WHAT IS WOMEN’S SUFFRAGE MOVEMENT? :


The women’s suffrage movement was the struggle for the right of women to vote and run for office
and is part of the overall women’s rights movement. In the mid-19th century, women in several countries most
notably, The U.S. and The Great Britain formed organizations to fight for suffrage.

BACKGROUND:
As the new American nation faced the beginning of the Nineteenth Century, it presented the irony of a
political regime committed to the norm of representative government under which most adults were not
allowed to vote. After the Revolution, states enacted constitutions that imposed a variety of restrictions on
eligibility for the suffrage right. Property and religious qualifications were imposed, women were excluded
from the franchise regardless of their wealth or other characteristics, slaves had no civil or political rights, and
Native Americans were not considered a part of the citizenry. With the beginning of the new century however,
demands by disenfranchised white males for participation in government arose. These men argued that their
exclusion from the electorate violated principles of autonomy and self-rule upon which the American polity
had been founded. Their agitation together with evolving conceptions of personal independence and changing
social conditions combined to bring about the almost complete enfranchisement of white men by the middle
of the 1800s.In this way, these new voters attained an official relationship with their government - that of
citizen which was reinforced with each trip to the ballot box.

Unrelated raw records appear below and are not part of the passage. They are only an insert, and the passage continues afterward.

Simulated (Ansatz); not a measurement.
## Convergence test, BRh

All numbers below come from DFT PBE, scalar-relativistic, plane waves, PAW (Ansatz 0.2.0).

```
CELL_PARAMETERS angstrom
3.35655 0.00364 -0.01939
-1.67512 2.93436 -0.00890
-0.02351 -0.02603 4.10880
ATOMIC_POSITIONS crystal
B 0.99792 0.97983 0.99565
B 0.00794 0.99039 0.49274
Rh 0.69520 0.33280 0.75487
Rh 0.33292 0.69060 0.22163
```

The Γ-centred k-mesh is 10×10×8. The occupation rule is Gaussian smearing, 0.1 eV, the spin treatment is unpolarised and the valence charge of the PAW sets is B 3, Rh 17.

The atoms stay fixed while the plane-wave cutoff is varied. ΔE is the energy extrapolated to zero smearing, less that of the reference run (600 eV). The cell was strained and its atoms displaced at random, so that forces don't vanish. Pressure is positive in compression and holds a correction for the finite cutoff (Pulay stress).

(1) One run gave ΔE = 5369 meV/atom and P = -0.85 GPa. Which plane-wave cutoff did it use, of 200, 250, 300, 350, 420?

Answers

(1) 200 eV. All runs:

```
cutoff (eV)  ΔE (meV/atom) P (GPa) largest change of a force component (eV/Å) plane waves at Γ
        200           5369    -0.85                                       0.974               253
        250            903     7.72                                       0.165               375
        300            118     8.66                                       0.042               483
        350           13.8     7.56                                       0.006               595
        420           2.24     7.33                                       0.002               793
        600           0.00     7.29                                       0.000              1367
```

In contrast, the condition of women was conceived of so differently from that of men that it was unclear
whether they were citizens in their own right or had any political relationship with the state. The women also
had certain limitations. Firstly they were economically dependent on men. Second, women did not have
freedom of speech or association. They were verbally and physically intimidated from appearing in public
without appropriate escort. Third, women bore the brunt of housework, and married women were subjected
to a lifetime of reproduction and child care. Females were expected to marry and they were subjected to the
physical and mental authority of their husbands and confined to the private sphere of home and family. Thus,
the domination of women by men through the operation of law and custom was quite explicit in the last
century, and women were largely invisible in the political realms of the American society. The founders of
the women's rights movement sought to change this reality. They needed a symbol of autonomy and
independence to use as a tool to escape their dominated status. That symbol was the voting right.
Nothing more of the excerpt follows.